OpenVPN manual states that it will trust any certificate that is descendant of the CA certificate you configured in it. So, to really separate VPNs you omit root certificate from all configurations. It won't be used anywhere, adds no value or benefit, so why bother maintaining it? Just take EasyRSA and create an separate and independent "root, single-level" CA for each VPN.
I don't know why you listed port 443 here; it is rarely used for OpenVPN because it is well known HTTPS port and often is occupied, so when it's used it's often tricky configurations involving port-share
. For that case, sslh
is superior, at least because you can use its "transparent mode" for daemons to see the real IP of the remote and not bother with the way OpenVPNs makes that information avaliable. Though I doubt you need this peculiarity for your project. Other than that, you can really use arbitrary port numbers. 1194 is listed as "official" but nothing forbids you from setting 11941 or 1195 or 5000 (which was suggested fifteen years ago) or anything else. Pick a set of ports, let's say staring with 1194 and up, and just add one for each successive VPN instance.

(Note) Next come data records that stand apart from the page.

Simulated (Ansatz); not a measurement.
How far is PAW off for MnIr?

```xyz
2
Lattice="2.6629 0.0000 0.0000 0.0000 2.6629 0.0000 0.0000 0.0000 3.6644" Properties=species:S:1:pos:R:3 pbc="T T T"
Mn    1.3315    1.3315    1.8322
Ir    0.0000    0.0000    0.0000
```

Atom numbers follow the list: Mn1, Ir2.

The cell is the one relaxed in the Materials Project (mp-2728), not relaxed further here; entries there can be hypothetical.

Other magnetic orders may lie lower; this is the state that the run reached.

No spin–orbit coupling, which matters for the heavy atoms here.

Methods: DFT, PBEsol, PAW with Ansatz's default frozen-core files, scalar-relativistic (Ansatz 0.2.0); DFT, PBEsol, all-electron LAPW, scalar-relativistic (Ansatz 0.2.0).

The rest is correct: you use separate (public) ports for independent daemons, and run them as separate SystemD units. Consider separate containers for different VPNs: while it's possible to run separate VPN instances in the single namespace, it is easier and less error-prone to just do split them (and not much more resource consuming). As I understood, your customers are unrelated entities, so this would be more straightforward way separate them. In that case VPN configurations inside containers may use the default port, but you'll forward (publish) different ports for them.
Designate some system solely for managing VPNs; it will store your CAs and only it can therefore issue certificates. That system will be also needed to to issue CRLs; by default CRLs live for 30 days, and if you configure crl-verify
(you will!), when the CRL expires the VPN will stop accepting new connections until it is valid again. So what you really need to automate is CRL reissuance and distribution. When updating the CRL file you don't need to reload the daemon, so simple scp
to the target system over the old file is enough.
It is useful to create a OpenVPN client configuration file template and generate client configurations with embedded certificates from that template; that saved me much time even without Ansible. I often customize bundled openssl.cnf
and vars
files to add several fields and remove unused, and to reorganize things and for it to run with less questions (or with no questions, for batch-processing). For your case it may be useful to have such templates and generation scripts for creating new VPNs and server configurations too. Such templates, scripts and customisations will be useful for Ansible playbooks that instantiate new customer or new IoT device of an existing customer. For the latter, it may be nice to tie certificate's CN to the serial number of the IoT device, which should simplify accounting.